At the same time, Rodney’s business, RPM Transmissions in Anderson, Indiana, was booming, with drivers across the country showcasing the strength of his products in both street and strip cars. Among them is Chevrolet Performance Challenge Series and NMCA racer Glenn Pushis.
“I only run RPM Transmissions in our race cars,” said Glenn Pushis, a multi-time champion who competes in Holley EFI Factory Super Cars and Scoggin-Dickey Parts Center Chevrolet Performance Stock. “Rodney is easy to work with and works with your combination, sourcing only the best components for your application. Rodney has been around heads-up racing for many years, and knows what it takes to win.”
Read on for more about the motivated Massengale, who continuously comes up with ways to help drivers—including his son Camren—put power to the pavement.
We were surprised to see you climb out of your race car when you were very competitive and hand the keys to your red IRS-suspended, 2001 Corvette Z06 over to your son Camren.

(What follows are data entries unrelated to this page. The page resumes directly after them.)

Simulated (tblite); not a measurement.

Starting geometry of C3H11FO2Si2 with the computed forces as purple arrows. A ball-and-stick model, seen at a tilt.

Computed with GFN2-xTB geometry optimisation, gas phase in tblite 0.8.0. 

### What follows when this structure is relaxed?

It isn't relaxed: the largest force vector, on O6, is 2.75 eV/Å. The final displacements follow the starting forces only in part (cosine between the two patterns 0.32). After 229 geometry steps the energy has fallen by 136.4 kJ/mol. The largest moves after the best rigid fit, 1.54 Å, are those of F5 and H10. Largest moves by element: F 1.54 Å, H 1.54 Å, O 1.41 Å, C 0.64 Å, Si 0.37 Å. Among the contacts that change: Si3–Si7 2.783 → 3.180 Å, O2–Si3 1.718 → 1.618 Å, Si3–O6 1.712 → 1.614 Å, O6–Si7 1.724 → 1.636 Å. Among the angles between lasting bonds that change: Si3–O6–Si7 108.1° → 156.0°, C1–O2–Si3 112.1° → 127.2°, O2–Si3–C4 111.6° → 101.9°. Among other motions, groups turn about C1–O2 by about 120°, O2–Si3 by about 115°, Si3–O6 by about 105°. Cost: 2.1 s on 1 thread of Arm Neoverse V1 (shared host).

It really was an easy decision, especially considering what a good kid Camren is, and I had no problem handing the keys over to him. I wanted to experience the father and son deal, and I like helping him. In addition to that, considering he has won more races than me, I’d say he’s probably a better driver than me. In 2018, he’s still going to run the red Corvette in Real Street and Xtreme Street, and he’ll do some Ultra Street racing, and it’s going to be a good year. I have way more fun with him driving, and I have put him in the beam every single time he has staged the car. He hasn’t taken a light without my being on the starting line with him, and I would like to keep it that way.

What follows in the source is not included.